We can selectively close certain inputs or outputs to generate specialized proxies.

For example, a Producer is a Proxy that can only output values to its downstream interface:

 Upstream | Downstream
     +----------+
     |          |
 C  <==        <== ()
     | Producer |
 () ==>        ==> b
     |          |
     +----------+

 type Producer p b m r = p C () () b m r

 -- The 'C' type is uninhabited, so it 'C'loses an output end

A Consumer is a Proxy that can only receive values on its upstream interface:

 Upstream | Downstream
     +----------+
     |          |
 () <==        <== ()
     | Consumer |
 a  ==>        ==> C
     |          |
     +----------+

 type Consumer p a m r = p () a () C m r

A Pipe is a Proxy that can only receive values on its upstream interface and send values on its downstream interface:

 Upstream | Downstream
     +--------+
     |        |
 () <==      <== ()
     |  Pipe  |
 a  ==>      ==> b
     |        |
     +--------+

 type Pipe p a b m r = p () a () b m r

When we compose proxies, the type system ensures that their input and output types match:

       promptInt    >->    take' 2    >->    printer

     +-----------+       +---------+       +---------+
     |           |       |         |       |         |
 C  <==         <== ()  <==       <== ()  <==       <== ()
     |           |       |         |       |         |
     | promptInt |       | take' 2 |       | printer |
     |           |       |         |       |         |
 () ==>         ==> Int ==>       ==> Int ==>       ==> C
     |           |       |         |       |         |
     +-----------+       +---------+       +---------+

Composition fuses these into a new Proxy that has both ends closed, which is a Session:

     +-----------------------------------+
     |                                   |
 C  <==                                 <== ()
     |                                   |
     | promptInt >-> take' 2 >-> printer |
     |                                   |
 () ==>                                 ==> C
     |                                   |
     +-----------------------------------+

 type Session p m r = p C () () C m r

A Client is a Proxy that only uses its upstream interface:

 Upstream | Downstream
     +----------+
     |          |
 a' <==        <== ()
     |  Client  |
 a  ==>        ==> C
     |          |
     +----------+

 type Client p a' a m r = p a' a () C m r

A Server is a Proxy that only uses its downstream interface:

 Upstream | Downstream
     +----------+
     |          |
 C  <==        <== b'
     |  Server  |
 () ==>        ==> b
     |          |
     +----------+

 type Server p b' b m r = p C () b' b m r

The compiler ensures that the types match when we compose Servers, Proxys, and Clients.

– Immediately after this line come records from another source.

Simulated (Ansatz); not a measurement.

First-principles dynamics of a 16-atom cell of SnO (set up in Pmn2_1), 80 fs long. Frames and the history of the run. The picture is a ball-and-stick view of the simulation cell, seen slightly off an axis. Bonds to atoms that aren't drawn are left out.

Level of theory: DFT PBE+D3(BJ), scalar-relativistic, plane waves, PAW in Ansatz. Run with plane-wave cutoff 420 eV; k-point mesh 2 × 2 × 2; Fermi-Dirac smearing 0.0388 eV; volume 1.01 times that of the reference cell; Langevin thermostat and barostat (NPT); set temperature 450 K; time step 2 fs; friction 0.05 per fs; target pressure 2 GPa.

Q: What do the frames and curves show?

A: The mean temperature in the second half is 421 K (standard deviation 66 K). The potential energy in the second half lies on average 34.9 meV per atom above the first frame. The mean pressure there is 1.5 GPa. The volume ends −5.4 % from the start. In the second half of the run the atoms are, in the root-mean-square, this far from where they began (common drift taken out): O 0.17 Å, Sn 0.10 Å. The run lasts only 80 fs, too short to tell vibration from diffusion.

        comparer   >->     cache   >->      threeReqs

     +----------+        +-------+        +-----------+
     |          |        |       |        |           |
 C  <==        <== Int  <==     <== Int  <==         <== ()
     |          |        |       |        |           |
     | comparer |        | cache |        | threeReqs |
     |          |        |       |        |           |
 () ==>        ==> Bool ==>     ==> Bool ==>         ==> C
     |          |        |       |        |           |
     +----------+        +-------+        +-----------+

This similarly fuses into a Session:

     +----------------------------------+
     |                                  |
 C  <==                                <== ()
     |                                  |
     | comparer >-> cache >-> threeReqs |
     |                                  |
 () ==>                                ==> C
     |                                  |
     +----------------------------------+

pipes encourages substantial code reuse by implementing all abstractions as type synonyms on top of a single type class: Proxy. This makes your life easier because:

  • You only use one composition operator: (>->)
  • You can mix multiple abstractions together as long as the types match

Request and Respond

There are only two ways to interact with other proxies: request and respond. Let's examine their type signatures to understand how they work:

 request :: (Monad m, Proxy p) => a' -> p a' a b' b m a
                                  ^                   ^
                                  |                   |
                       Argument --+          Result --+

request sends an argument of type a' upstream, and binds a result of type a. Whenever you request, you block until upstream responds with a value.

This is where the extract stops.